Oct 11, 2017
The business of wind energy isn’t only huge companies; my sons and I run our own small wind farm in Eastern Oregon called Lime Wind.
I got into the locally owned renewable energy business because I felt a responsibility to the planet because of Climate Change and I felt I had the capability to do something about it. I also wanted to build a sustainable career for my family.
I believe when we generate power here in rural eastern Oregon with local ownership and the renewable resources we have, we can keep most of the wealth in our state and in our communities while providing carbon free energy to urban areas that need it.
Before Lime Wind, I was a woodworker building custom doors and windows. Now I manage and maintain six Nordtank 500 KW turbines with my two sons above a closed cement plant in a rural area of Baker County, Oregon. The land is owned by the Bureau of Land Management and our wind farm was the first wind farm built on public lands in Oregon. There were a lot of hurdles along the way and it took plenty of training and self-educating in order to make the concept become a reality. The turbines are now fully operational and provide enough energy annually to power about 600-800 households.

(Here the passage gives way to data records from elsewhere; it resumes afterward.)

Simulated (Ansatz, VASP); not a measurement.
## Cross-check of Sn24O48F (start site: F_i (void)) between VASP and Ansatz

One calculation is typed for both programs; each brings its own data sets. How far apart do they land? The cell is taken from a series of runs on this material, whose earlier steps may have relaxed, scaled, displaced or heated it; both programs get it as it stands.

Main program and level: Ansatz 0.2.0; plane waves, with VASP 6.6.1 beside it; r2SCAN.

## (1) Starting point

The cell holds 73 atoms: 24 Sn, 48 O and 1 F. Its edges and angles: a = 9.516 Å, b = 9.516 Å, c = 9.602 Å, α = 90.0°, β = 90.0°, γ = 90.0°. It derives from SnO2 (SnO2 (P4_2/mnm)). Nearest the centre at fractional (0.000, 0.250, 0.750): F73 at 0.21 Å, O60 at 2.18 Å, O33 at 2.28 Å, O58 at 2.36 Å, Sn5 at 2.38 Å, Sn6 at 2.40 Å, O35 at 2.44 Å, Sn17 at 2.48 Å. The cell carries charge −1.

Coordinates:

We continue to promote local renewable energy of all types, but the landscape has change and small independent power producers are having trouble getting projects off the ground. There is more sun and wind in rural parts of eastern Oregon, and our rural communities could use the industry, but the same opportunities that I had in developing Lime Wind are not here now to develop small locally owned renewable energy projects.When we do not value all the benefits of locally owned community renewable energy projects we shortchange ourselves and our future.